The MPW Insiders Network is an online community where the biggest names in business and beyond answer timely career and leadership questions. Today’s answer for, “What’s the biggest misconception women have about success?” is written by Kira Makagon, EVP of Innovation at RingCentral.
Many women feel that there will be a “safe space” in the working world once they’ve become successful. But the truth is that once we arrive at whatever level of success we’ve attained, we don’t enter some club that allows us to relax and kick back—which, I feel, is a stark contrast to how the “boys’ club” operates. What success looks like for women is often distinct from what it looks like for men.

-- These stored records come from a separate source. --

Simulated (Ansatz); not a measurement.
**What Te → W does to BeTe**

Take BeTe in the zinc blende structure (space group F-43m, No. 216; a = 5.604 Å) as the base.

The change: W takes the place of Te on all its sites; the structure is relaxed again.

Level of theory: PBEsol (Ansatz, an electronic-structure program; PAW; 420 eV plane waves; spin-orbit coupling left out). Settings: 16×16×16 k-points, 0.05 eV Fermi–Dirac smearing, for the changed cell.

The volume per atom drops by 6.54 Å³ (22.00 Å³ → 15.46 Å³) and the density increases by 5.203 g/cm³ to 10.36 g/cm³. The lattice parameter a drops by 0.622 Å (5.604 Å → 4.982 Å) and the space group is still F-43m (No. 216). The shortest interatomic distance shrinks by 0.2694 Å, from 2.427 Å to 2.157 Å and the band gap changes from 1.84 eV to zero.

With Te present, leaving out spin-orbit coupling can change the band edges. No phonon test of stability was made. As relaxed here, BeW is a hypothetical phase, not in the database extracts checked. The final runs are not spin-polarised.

When women make it to the top, we’re still treated as the anomaly. There are hosts of reasons that this has to change, especially because of the value that gender diversity offers to our companies. Beyond a broader array of perspectives and ways to approach problems, gender diversity adds value to our bottom lines. I’ve written before that many women-led businesses are yielding better ROIs than those run by men. So why is it that I’m frequently asked about my success with questions like, “Why did you succeed and other women didn’t?” That’s a question for which I don’t have an answer. It’s not like there’s some kind of secret sauce or secret handshake that admitted me to this special club. I got here via my own hard work, drive, and determination—the same way that, I believe, any other woman or man achieves success.
Is “Why did you succeed and other men didn’t?” a question you’re often asked? Unconscious bias is a part of life. When women make it to the top, we often find ourselves fighting and re-fighting the same battles—justifying how we got there or our right to be there when few would ask the same of a man. It’s exhausting.
We can make our presence at the top less exhausting, though. In part to guard against bias, it’s important that we have our own networks, regardless of job title. The value of this is as significant when we reach the pinnacle of our career as it is in the beginning. It’s a support system more than a mentorship system, and it’s proved invaluable to me, in part because there is a certain truth to executive leadership being a “boys’ club.”
Think about how men socialize outside of work: sports games, golf, bars, etc. They’re not solely having fun when they do those things together; they’re networking, discussing business, etc. And while women often aren’t excluded from these outings, it’s pretty rare to find women opting in to activities that we don’t traditionally enjoy as much. But even though we may not choose to gather around the same things, we can gather with the same intentionality: to foster relationships, to enjoy each other’s company, and to offer support when needed for issues that we share—issues which, unfortunately, often still center around our gender.
One of my most popular pieces I’ve ever written is on pay equity, in part because of how it resonates with women’s shared experiences. While we need male allies in order to impact change on these issues of importance to us, we need each other even more, including holding each other up as examples. Former U.S. secretary of state Madeleine Albright has said it strongly: “There’s a special place in hell for women who don’t help each other.” Men support other men. We must do the same.
I caution successful entrepreneurs to steer clear of the glass cliff, especially. Once you’re in a leadership role, cease to be your gender. Just be an inspiring leader. Confidence goes a long way with regard to making a positive impression as a success, regardless of gender.